5/10
Well-shot rip-off
21 October 2018
As far as "Exorcist" rip offs go, "L'Anticristo" isn't as bad as "Beyond the Door", which is small praise indeed. It benefits in numerous scenes from the cinematography of one Aristede Massaccessi - otherwise known as trash purveyor Joe D'amato. This is the guy who was so eager to cash-in on Hollywood success stories that he would generally go into production on a movie as soon as he heard that one like it was being produced in America. He wouldn't even wait to see the finished product.

If you have ever had to sit through one of those cinematic turds, you might be surprised to hear that the man did indeed have talent. I still commend people to his best movie, "Buio Omega", which showed that within that money-grubbing exterior beat the heart of an artist - even if it was an artist who wanted to show you people's fingernails being ripped out.

But that's enough about D'Amato. We're here to talk about "L'Anticristo", the 1974 "Exorcist" cash-in. What is there to say about this movie? Not a whole lot, it turns out, except for the astoundingly silly premise. I'm not talking about the supernatural junk - obviously nobody expects that to be plausible. I'm talking about the film's supposed catalyst for its protagonist's possession. You see, she's a sexually frustrated paraplegic who lost the ability to walk in a car accident when she was a child. Why, or how, does she become 'possessed'? She endures a hypnosis session designed to help her walk again. How is hypnosis supposed to help her do that? Did the car accident merely cause her to forget?

The movie is a little more interesting than the typical "Exorcist" clone in that the woman in this story has been "possessed" by the spirit of a medieval witch, who she perhaps was in a past life. The scenes with the witch are interestingly shot, reminding me of Russell's "The Devils", and the scene where the woman meets Satan is also strikingly shot.
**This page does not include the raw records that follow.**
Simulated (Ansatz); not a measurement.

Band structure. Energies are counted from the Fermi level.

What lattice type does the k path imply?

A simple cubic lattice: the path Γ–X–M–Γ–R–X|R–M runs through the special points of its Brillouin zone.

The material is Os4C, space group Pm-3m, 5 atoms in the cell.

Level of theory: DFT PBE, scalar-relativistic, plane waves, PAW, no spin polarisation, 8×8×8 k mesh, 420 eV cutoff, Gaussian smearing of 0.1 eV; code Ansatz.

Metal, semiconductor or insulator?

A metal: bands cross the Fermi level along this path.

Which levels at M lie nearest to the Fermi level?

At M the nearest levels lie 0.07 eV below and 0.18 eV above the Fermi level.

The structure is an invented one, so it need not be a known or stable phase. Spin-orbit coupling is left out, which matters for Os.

However, after these scenes the movie falls back onto its source material, with the requisite projectile vomiting and levitation, which can't do anything other than remind you how better the original movie was than the one you're watching.

It finishes with a chase scene in an ancient ruin, which is again well shot, and a welcome relief from the indoor scenes where the movie ticked off all the motifs "Exorcist" made famous.